As a new show about artist and designer Eric Ravilious prepares to open at the Dulwich Picture Gallery, we ask six contemporary practitioners working in the fields of and art and design to talk about their genre-defying heroes.

David Blamey

Prolific artists make me wary. It’s probably a neurosis, but high-yield forms of expression generally arouse suspicion in me. The standout exception to this predisposition is Dieter Roth (1930-98), a Fluxus artist whose abundant output moved with ease across graphic design, painting, printmaking, sculpture, performance, music and publishing. Best known for works such as his ‘literary sausages’, which comprised pulverised magazines and periodicals, fat, gelatin, water, and spices stuffed into wurst casings, he was also the producer of a seminal body of artist’s books. Between 1969–79, for example, he created 20 Gesammelte Werke publications, a series of tomes that remixed many of the projects he’d made over the preceding years. In keeping with Roth’s personality, the overall endeavor is a combination of chaos and organisation. Volume 3 is a good case in point: both creative energy and control are brought to bear on two geometric compositions that grow exponentially as they are passed through the press multiple times. The result is a space/time experience for the reader that moves beyond notions of concrete poetry or abstraction to transcend all conventional creative boundaries – including those of ‘art’ and ‘design’.

davidblamey.com
openeditions.com




Scott King, Chair of Visual Communication, University of the Arts, London


I’ve always been very interested in the work of the Florentine architectural group Superstudio. Their most famous project Monumento Continuo (1969), in which they propose to cover the entirety of the Earth's surface with a concrete shell, was an enormous influence on me as a student. They opened my eyes to thinking that even the applied arts could simply exist as 'works of the imagination’; not something that necessarily had to be made or built, but work that could exist only as the illustration of an idea.

scottking.co.uk

Brave New Alps

In 2010 we fell for the practice of Kate Rich – a radical trader and hacker. Since 2003, she has been trading coffee in rather unusual ways through her project Feral Trade. Rich imports coffee directly from a farmer in El Salvador and then sells and ships it from Bristol through her physical social network. Kate positions herself as an artist, but she does a lot of design: from crafting social relations as trade routes via the digital tracking of shipments to the neat typographic labelling of the coffee bags.





brave-new-alps.com

Noel Douglas

Working at the intersections between Art, Performance, Design and Politics, Liberate Tate is the collective moniker for a group of very talented troublemakers who have been running a campaign of uninvited direct actions, backed up by lobbying, that intends to end BP’s funding of the Tate galleries. Each performance is a brave, beautifully planned intervention that takes its form and aesthetic seriously, and reaffirms the living potential of creativity against the culture of death that the fossil fuel industry sells. A recent Liberate Tate Freedom of Information request showed Tate gets around £240,000 a year on average from BP, a bad deal for them, us and the planet.

Most recent performance:

The Reveal (fake bank notes worth £240,000 thrown from Members Gallery in Tate Britain)
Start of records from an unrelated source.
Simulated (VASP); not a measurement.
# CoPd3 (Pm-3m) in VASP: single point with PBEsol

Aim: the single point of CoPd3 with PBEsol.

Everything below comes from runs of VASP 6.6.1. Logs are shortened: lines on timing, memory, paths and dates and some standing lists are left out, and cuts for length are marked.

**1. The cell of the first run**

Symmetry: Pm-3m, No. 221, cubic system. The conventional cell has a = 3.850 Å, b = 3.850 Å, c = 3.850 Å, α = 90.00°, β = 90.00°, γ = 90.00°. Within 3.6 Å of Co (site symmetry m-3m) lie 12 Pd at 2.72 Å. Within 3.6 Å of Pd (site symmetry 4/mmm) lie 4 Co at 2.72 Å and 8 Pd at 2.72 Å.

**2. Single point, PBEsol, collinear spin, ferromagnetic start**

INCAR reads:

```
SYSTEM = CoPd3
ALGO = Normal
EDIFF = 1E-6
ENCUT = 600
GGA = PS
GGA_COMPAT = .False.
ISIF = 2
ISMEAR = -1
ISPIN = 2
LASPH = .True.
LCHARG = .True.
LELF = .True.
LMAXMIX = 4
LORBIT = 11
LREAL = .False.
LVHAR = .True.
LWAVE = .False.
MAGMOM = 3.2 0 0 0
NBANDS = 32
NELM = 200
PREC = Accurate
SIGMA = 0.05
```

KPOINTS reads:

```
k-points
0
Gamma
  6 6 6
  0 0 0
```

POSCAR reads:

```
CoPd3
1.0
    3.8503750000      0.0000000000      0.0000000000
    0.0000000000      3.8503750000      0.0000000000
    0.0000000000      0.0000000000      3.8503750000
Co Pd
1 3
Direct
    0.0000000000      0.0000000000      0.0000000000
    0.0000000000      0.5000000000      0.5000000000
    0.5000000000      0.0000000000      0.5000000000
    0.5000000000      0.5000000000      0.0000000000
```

Most ambitious performance:

The Gift (a 16m long wind Turbine blade installed in the Turbine Hall, Tate Modern)

noeldouglas.net

James Langdon


I remember watching a television interview with the film director and editor Walter Murch. He was describing an early work, his sound design on Francis Ford Coppola’s The Godfather. In one scene, set in a restaurant in the Bronx, the lead character is in a moment of psychological trauma. The viewer hears the ambient sound from a subway train. The sound amplifies progressively until it reaches a screeching peak at the precise moment that the character cracks. The restaurant where the scene was filmed isn’t next to a subway: Murch imposed the sound in the editing process, manipulating this perfectly believable element until it becomes a narrative device in service of the filmmaker’s vision. It’s a wonderfully ingenious union of meaning and engineering.

jameslangdon.net

Design Displacement Group


Designers today (ex)change in the field of art and vice versa. They intertwine lovingly on each others’ discourses; they are like two branches extending from one tree to create common stock. In our opinion, the people who manage to migrate between these states today most successfully are Slavs and Tatars and Aleksandra Wasilkowska.

Then there is also our favourite architect-artist, Vito Acconci. Through the use of language he moulds experiences across and through forms – from passages of poetry, live spoken word encounters and monumental, constructed architectural space. When we observe his body of work, we are left wondering where the design begins and ends.